GSoC 2025 ideas list

JabRef in Google Summer of Code 2025

JabRef is a powerful, open-source, cross-platform citation and reference management tool designed to help researchers stay organized and efficient. With JabRef, you can effortlessly collect, organize, and manage your literature sources, giving you more time to focus on what truly matters: your research.

By contributing to JabRef, you contribute to advancing global research. Trusted by over 10,000 researchers worldwide, JabRef plays a vital role in shaping the future of academic and scientific discovery. Your skills and creativity can help push the boundaries of what JabRef can achieve.

Built in Java, JabRef is designed with a strong emphasis on high-quality, modern, and maintainable code. As a contributor, you’ll have the opportunity to enhance your technical skills, deepen your understanding of Java development, and learn best practices in open source collaboration. Whether you're a beginner or an experienced developer, working on JabRef will help you grow as a programmer while making a meaningful impact on a tool that supports researchers around the globe.

We are passionate about open source and pride ourselves on fostering collaboration within a diverse and inclusive community. JabRef is dedicated to providing a welcoming environment for newcomers to open source, making it an ideal starting point for anyone eager to contribute. With four successful years of Google Summer of Code (GSoC) participation, we’ve achieved significant milestones in enhancing JabRef as a user-friendly research tool. Each project has been a meaningful step toward empowering researchers worldwide. As a GSoC participant with JabRef, you'll have the opportunity to grow your technical skills, coding expertise, and open source experience. Beyond the invaluable learning, participants receive a stipend from Google and gain access to a global professional network that can open doors for their future.
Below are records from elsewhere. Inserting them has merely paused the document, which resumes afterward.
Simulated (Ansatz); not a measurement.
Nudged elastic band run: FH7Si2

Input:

Below, you’ll find some project ideas to inspire your contributions to JabRef through GSoC. We’ve also included links to provide more background information and context.

Links

What is Google Summer of Code?
GSoC timeline
- latest proposal deadline: TBA
- coding until: TBA 18:00 UTC (can be extended under conditions)
GSoC stipends: starting at 750 USD, depending on the country.
Google's guide on making first contact
Checklist for items contained in the proposal
Google's guide on wrting a good proposal

(All summarized information is tentative. The definitive information is on the linked pages.)

Projects

This page lists a number of ideas for potential projects to be carried out by the persons participating in Google Summer of Code 2025. This is by no means a closed list, so the possible contributors can feel free to propose alternative activities related to the project (the list of feature requests and the GitHub issue tracker might serve as an additional source of inspiration). Students are strongly encouraged to discuss their ideas with the developers and the community to improve their proposal until submission (e.g., using the Gitter Channel or the forum). It's also a good idea to start working on one of the smaller issues to make yourself familiar with the contribution process. Successful pull requests increase the chance of being accepted as mentee.

Improved Journal Abbrevations

Currently, JabRef has a single list of journal abbreviations. This list is a combined list of the .csv files at https://github.com/JabRef/abbrv.jabref.org/tree/main/journals. Instead of the dropdown of JabRef should not show a single "JabRef built in list", but should show the various lists we offer: build-in lists, external lists, custom lists. Then, one can enable and disable with a click. This eases the users to find issues in abbreviations lists and allows allows users to customize the lists according to their field (e.g., physics, information science, ...).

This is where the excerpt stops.